In, part two of the knowledge management series, Vince Brown examines the extent to which the practice of KM has been adopted in Australia.
AS defined in article one, knowledge management is the putting in place of behaviours, procedures, support structures and tools to encourage and enable the acquisition, creation, storage, sharing and application of knowledge.
Emerging as a distinct management discipline in the early 1990s, it has now become one of the hottest topics of discussion in the management community worldwide.
So what is the extent of KM adoption in Australia?
“Common to all such initiatives, be they referred to as KM or not, is a desire by organisations to embrace a more concerted effort to restructure their internal procedures and practices to survive and thrive in a knowledge driven economy,” he said.
“Australian organisations employ a range of management strategies such as total quality management and the measurement of intellectual and human capital, each of which are modes of KM. However, when these practices are drawn together to achieve a coherency supporting communities of knowledge within the organisation, this is KM. In this sense, the practice of KM in Australia is widespread.”
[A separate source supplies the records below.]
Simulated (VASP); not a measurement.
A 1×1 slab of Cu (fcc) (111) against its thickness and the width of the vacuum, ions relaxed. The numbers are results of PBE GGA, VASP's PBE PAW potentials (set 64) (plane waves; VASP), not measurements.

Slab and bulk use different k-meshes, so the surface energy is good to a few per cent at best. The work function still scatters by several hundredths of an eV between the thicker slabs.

Indeed, a report released by the OECD in 2001 entitled The New Economy: Beyond the Hype indicated that Australia was ranked third in the world in the adoption of KM practice.
“This puts Australia at the forefront of KM practice world-wide,” Professor Clarke said.
“This is unsurprising, for the innovative nature of Australian enterprise that underpinned its rapid adoption of information technologies has now led to a similar exploration and acceptance of KM practices.”
However, Professor Clarke warned that the development and implementation of KM in Australian organisations was unlikely to proceed without experiencing some difficulties.
He agreed that the ‘bandwagon effect’, commonly associated with other emerging technologies and practices, had emerged to be problem for KM as well.
“Once a good idea like KM develops, the consultants move in and the hype begins,” Professor Clarke said.
“This often results in organisations jumping on the bandwagon, buying into so-called KM products and services without due consideration as to how these will impact upon their key functional stategies and operations.
“Consequently, when these often costly changes and investments fail to return a financial or operational benefit, KM stands to get a bad name.
“At a minimum disillusionment in KM may result in causing potential adopters to lose interest and enthusiasm for the practice.”
Another common obstacle for the adoption of KM within Australian organisations is the resistance to the practice put up by those who feel threatened by initiatives designed to embrace the new information world.
“The implementation of a KM culture within an organisation has to be sensitively handled, for many people feel disconcerted and anxious about being required to participate meaningfully in a knowledge-centered workplace,” Professor Clarke said.
“Although there is little problem in gaining acceptance by the younger members of the workforce, the so-called ‘digital natives’[aged under 25], the older generations, often referred to as the digital immigrants, require a great deal of encouragement and facilitation.”
Overall, however, the adoption of KM by Australian organisations, for-mal or otherwise, has been positive.
In keeping with international practice, Standards Australia has developed an innovative KM framework that can be found at www.knowledge.standards.com.au and has been recognised as being one of the world’s best.
Professor Clarke said that the development of KM standards was very important to keeping in step with the rest of the world.
“Australia has worked very hard to create good codes of practice for KM and has carefully avoided developing standards that are rigid and prescriptive,” he said.
“This approach recognises that KM is often part of a creative process unique to each organisation and that a highly structured and inflexible framework would often have little applicability.”
In conclusion, Professor Clarke indicated that Australia’s international business success would only persist if it continued to embrace innovation as enthusiastically as it has to date.
“Australia has a good position in the world economy,” he said.
“However, to maintain it, educational systems, technical infra-structure and business practices will have to remain commensurate with the rest of the world. KM will serve a key role in this endeavour.”